JACKSON — Mississippi’s 2014 U.S. Senate race has been dominated by a bitter Republican primary that never seems to end. One of the state’s largest political gatherings, the Neshoba County Fair, could help shift the focus to a Democrat-versus-Republican narrative heading toward the Nov. 4 general election.
The Democratic nominee for Senate, former U.S. Rep. Travis Childers, is scheduled to speak at the fair for 10 minutes on July 31. Six-term Republican Sen. Thad Cochran is scheduled for 10 minutes just after Childers.
Cochran’s campaign staff originally said he would speak at the fair only if the Senate isn’t working in Washington. They were firmer last week in saying he will show up at Neshoba.
The fair is a longstanding annual tradition in the red clay hills of east central Mississippi. In addition to horse races and midway rides, it features two days of political speeches under a tin-roofed pavilion the size of a small church, complete with long wooden benches and sawdust underfoot.
The audience is frequently rowdy, always conservative and overwhelmingly white. It can be a tough crowd for Democratic candidates, who have been heckled by people holding signs with a local Democrat’s picture between cutout photos of folks like Hillary Clinton and Mississippi’s only black congressman, Rep. Bennie Thompson.

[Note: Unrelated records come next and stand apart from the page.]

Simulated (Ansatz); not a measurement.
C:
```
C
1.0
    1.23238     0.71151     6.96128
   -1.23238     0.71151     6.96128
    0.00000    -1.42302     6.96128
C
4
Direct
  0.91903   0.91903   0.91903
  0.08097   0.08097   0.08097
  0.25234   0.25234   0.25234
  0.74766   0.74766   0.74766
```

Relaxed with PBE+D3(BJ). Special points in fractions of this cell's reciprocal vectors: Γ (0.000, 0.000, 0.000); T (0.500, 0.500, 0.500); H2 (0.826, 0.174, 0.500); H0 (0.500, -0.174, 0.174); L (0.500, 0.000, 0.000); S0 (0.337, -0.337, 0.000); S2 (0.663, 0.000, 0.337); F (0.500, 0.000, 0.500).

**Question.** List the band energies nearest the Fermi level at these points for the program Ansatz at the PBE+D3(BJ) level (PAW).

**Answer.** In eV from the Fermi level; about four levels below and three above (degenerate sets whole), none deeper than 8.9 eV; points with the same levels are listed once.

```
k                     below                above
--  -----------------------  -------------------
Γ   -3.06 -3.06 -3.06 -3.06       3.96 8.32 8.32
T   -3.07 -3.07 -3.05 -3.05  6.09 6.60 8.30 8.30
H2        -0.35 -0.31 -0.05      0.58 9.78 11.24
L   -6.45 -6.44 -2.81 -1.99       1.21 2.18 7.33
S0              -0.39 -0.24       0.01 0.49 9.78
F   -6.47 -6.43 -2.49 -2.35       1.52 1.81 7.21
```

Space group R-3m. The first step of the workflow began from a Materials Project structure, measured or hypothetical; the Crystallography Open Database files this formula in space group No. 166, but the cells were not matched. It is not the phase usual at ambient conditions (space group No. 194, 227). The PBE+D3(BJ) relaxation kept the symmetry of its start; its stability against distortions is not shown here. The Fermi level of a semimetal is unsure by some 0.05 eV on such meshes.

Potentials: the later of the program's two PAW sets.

There are no similar large-scale gatherings geared mostly toward black audiences that are considered must-do stops for Mississippi politicians. If there were, it would be interesting to compare candidates’ own speeches there to their speeches at Neshoba, to note how much they tailor their message to the people staring back at them.
At Neshoba this year, expect Cochran to offer a full-throated denunciation of the federal health overhaul law and a less-than-subtle warning that the nation could suffer if Democrats keep control of the Senate with Nevada’s Harry Reid as majority leader. Expect Childers to sidestep any mention of Reid and instead focus on his own support for gun rights and opposition to abortion.
Neshoba County is best known to the wider world as the place where, 50 years ago this summer, three civil rights workers were ambushed by Ku Klux Klansmen, shot to death and buried in an earthen dam. Michael Schwerner, James Chaney and Andrew Goodman were killed on June 21, 1964. Their bodies were found 44 days later on Aug. 4, after an informant told the FBI where to dig.
On June 21, 2005 — 41 years to the day after the slayings — a mixed-race jury in Neshoba County convicted Edgar Ray Killen of manslaughter for masterminding the crime. A judge sentenced the former preacher to 60 years in prison, 20 for each death. He remains in the Mississippi State Penitentiary at Parchman.
In August 1980, Republican presidential candidate Ronald Reagan spoke at the Neshoba County Fair and declared: “I believe in state’s rights; I believe in people doing as much as they can for themselves at the community level and at the private level.” Critics pounced on Reagan’s mentioning “state’s rights,” a phrase often used by archconservatives to denounce federal involvement in school integration and voting-rights enforcement.
In the broader historical context of Neshoba County, and considering that Cochran survived the Republican primary with significant help from black voters, it would be noteworthy to hear Cochran take a stand on an issue he has largely avoided discussing in depth so far — a bill, supported by many civil-rights groups, that would restore federal oversight of elections in Mississippi and a few other states with a history of racial discrimination.